That had me laughing out loud, you should have left the name out to make it more of a puzzler :)

I apparently have been drawn to the occult for a long time and feel more comfortable with coils, capacitors and transmission lines than I do with the math behind them. Of course it's great to be able to just say 'ridiculously steep bandpass filter here' and expect it to work but I know that building that same thing out of discrete components - even if the same math describes it - would run into various very real limitations soon.

And here I am on a budget SDR speccing a 10 Hz bandfilter and it just works. I know there must be some downside to this but for the life of me I can't find it.


> I know there must be some downside to this but for the life of me I can't find it.

Literally Goethe's Faust (A Tragedy, Part I) .. you're good unless a poodle transforms into Mephistopheles on your deathbed.


I knew it ;)


I like your sales guy. Might have punched them after a while but that's right up there with the time someone tried to tell me there was no iron in steel because it wasn't in the ingredients list. And this someone sold stamped steel parts!


All you need to do is make use of a higher dimension to pack stuff into. And then mass produce to bring costs down. How hard can that be?


Skippy the Magnificent will solve this for us.

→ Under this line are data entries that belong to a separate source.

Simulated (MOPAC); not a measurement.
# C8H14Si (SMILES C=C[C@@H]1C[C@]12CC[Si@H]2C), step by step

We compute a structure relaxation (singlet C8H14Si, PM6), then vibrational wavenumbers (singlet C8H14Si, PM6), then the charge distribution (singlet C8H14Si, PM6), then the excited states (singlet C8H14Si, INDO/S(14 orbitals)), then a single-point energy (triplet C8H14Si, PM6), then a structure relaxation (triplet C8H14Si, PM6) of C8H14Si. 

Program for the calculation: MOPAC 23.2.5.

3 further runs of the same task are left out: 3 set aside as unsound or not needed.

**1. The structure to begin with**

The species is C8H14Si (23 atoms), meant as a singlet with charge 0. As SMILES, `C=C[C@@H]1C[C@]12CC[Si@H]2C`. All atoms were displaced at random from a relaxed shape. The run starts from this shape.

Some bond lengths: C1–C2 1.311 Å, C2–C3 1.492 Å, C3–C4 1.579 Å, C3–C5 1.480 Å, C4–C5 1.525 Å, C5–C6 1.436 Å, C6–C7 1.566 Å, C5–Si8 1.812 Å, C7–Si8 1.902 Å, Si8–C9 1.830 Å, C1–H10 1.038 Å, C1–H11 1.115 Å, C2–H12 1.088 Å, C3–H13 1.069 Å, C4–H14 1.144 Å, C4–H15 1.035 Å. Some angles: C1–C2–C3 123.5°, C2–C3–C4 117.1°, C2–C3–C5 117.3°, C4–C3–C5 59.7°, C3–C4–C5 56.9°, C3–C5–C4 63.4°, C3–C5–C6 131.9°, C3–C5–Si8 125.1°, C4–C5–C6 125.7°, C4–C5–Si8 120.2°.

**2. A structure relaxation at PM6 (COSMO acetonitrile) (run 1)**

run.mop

(reference to a character in the Expiditionary Force series by Craig Alanson

Only a very small portion of his physical presence is in local spacetime, with the rest in higher spacetime. He can expand his physical presence from the size of an oil drum or shrink to the size of a lipstick tube. He can’t maintain that for long without risking catastrophic effects. If he did, he would lose containment, fully materialize in local spacetime and occupy local space equal to one quarter the size of Paradise. The resulting explosion would eventually be seen in the Andromeda Galaxy.)